AUBURN HILLS – There’s a reason a handful of the most familiar national NBA reporters were convinced the Pistons were hot to deal and not just along the edges of their roster as Thursday’s trade deadline approached. It’s just not the reason they led you to believe.

Stan Van Gundy and Jeff Bower weren’t looking to radically recast their roster and suddenly veer from the path they started down two years ago with the 2015 deadline deal for Reggie Jackson.

But they likely were among the most active participants in calls among the roster of Bower’s peers, other NBA general managers. Because if you’ve been paying attention since Van Gundy set up shop as Pistons president of basketball operations and hired Bower as his right hand, that’s been their nature. They aggressively scout the market to know what other teams are thinking and which players might be available. They’ve made nine trades in less than three years.

“Certainly, Jeff talked to a lot of people,” Van Gundy said. “We made no secret of that. But we placed a high value on our guys, so we ended up standing pat – which is pretty much what we expected to do.”

Under Van Gundy and Bower, the Pistons scout the NBA as arduously as any team. One of the unique aspects of Van Gundy’s pitch to Pistons owner Tom Gores when Gores was deciding how to structure the organization in spring 2014 was hiring a full-time scouting staff to evaluate NBA personnel, staffing it effectively at the same levels as teams employ to evaluate college personnel. The Pistons have four full-time NBA scouts who file weekly reports on every NBA player.

The scope of their evaluation extends to their own 15-man roster. So when the Pistons engage in trade talks, they’re not throwing darts. They have hard data and long-form written evaluations of everybody in the NBA and the D-League, as well, and integrate internal and external evaluations.

“On top of all the work we do evaluating everybody else in the league and looking at deals, I’d like to think we do a pretty good job evaluating our own players and placing a proper value on them,” Van Gundy said. “So we weren’t going to just give guys away to make a deal and we weren’t going to judge guys based on just half a season here, either. We think we’ve got a pretty good overall picture of who we are. Keep moving ahead and hopefully we play better over these last 25 (games).”

For all of their conversations, Van Gundy said, there was never anything that was close to finalized – no deal where both sides liked what the other had to offer and an hour to discuss the deal to push it across the goal line was needed.
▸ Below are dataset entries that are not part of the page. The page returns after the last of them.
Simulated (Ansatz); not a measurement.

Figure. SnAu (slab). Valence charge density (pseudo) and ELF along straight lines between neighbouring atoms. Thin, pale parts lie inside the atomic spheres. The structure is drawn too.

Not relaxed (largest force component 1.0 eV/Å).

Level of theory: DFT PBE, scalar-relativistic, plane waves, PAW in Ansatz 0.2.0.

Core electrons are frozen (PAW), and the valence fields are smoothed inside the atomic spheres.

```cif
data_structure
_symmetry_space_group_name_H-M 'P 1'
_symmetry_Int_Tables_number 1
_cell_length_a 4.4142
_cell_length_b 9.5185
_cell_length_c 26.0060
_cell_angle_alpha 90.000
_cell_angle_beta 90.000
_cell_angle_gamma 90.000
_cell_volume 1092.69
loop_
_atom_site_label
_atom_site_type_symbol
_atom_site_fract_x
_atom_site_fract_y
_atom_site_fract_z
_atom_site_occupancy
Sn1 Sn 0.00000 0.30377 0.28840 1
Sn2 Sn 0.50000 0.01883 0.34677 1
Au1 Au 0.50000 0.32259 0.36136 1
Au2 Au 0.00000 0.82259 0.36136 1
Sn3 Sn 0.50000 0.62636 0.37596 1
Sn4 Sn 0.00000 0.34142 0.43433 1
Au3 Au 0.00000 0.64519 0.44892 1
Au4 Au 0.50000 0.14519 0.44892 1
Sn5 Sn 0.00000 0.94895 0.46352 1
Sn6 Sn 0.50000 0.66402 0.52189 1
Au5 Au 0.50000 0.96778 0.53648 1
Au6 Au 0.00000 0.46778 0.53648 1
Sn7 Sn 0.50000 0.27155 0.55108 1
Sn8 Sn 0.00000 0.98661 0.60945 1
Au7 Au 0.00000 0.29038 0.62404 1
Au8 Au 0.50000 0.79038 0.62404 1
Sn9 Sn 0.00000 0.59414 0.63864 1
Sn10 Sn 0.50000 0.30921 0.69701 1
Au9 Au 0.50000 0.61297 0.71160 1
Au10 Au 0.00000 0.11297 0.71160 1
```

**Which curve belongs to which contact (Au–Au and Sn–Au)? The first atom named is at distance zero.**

“There was nothing like that, that got close enough for us to really think about. There were things that went back and forth to where we’d say we wouldn’t do that, but what about this? A lot of talk; a lot of work. It’s tough on Jeff. I don’t think he’s gotten a lot of sleep.

“At the end of the day, we just didn’t see anything there that we thought was as good as what we had in the locker room right here.”

That last part goes back to Van Gundy’s conviction that the roster they built has more to offer than the 27-30 record the Pistons held as Thursday afternoon’s trade deadline passed – before the wild comeback from 18 points down to beat Charlotte in overtime.

“We’re not real happy with how we’ve played up to this point, but we still have a young group,” he said. “As much as you would like the progress to be steadily uphill, it’s not always. That doesn’t mean you lose faith in your guys. … What we try to do is be really aggressive in terms of looking for things that can make us better, but at the same time you don’t want to get that ‘deal fever,’ where you just want to make a deal so badly that you end up making a bad deal.”

The Pistons finished 16-9 over their last 25 games a season ago to secure the No. 8 playoff seed, then gave eventual champion Cleveland four tough games – the Pistons led in the fourth quarters of the first three and had a chance to win the fourth on a buzzer 3-pointer – in the first round of the playoffs.

No matter how many conversations Bower racked up, the bottom line was that he and Van Gundy didn’t find anything they felt improved the talent base or offered a more complementary mix for a roster they built with step-by-step logic.

“This team, I thought, made a good run last year,” Van Gundy said. “We added some good pieces that we’ve been really happy with. And for whatever reason, it hasn’t come together the way we would like this year. But part of it is saying, ‘You know what? We think we’re a little bit better than this.’ Another 25 games to the rest of the year, to play in meaningful games again and assess where we are, I think will be helpful. We’ll see what happens over the course of this and we’ll go into the summer with a better idea of where we need to go.”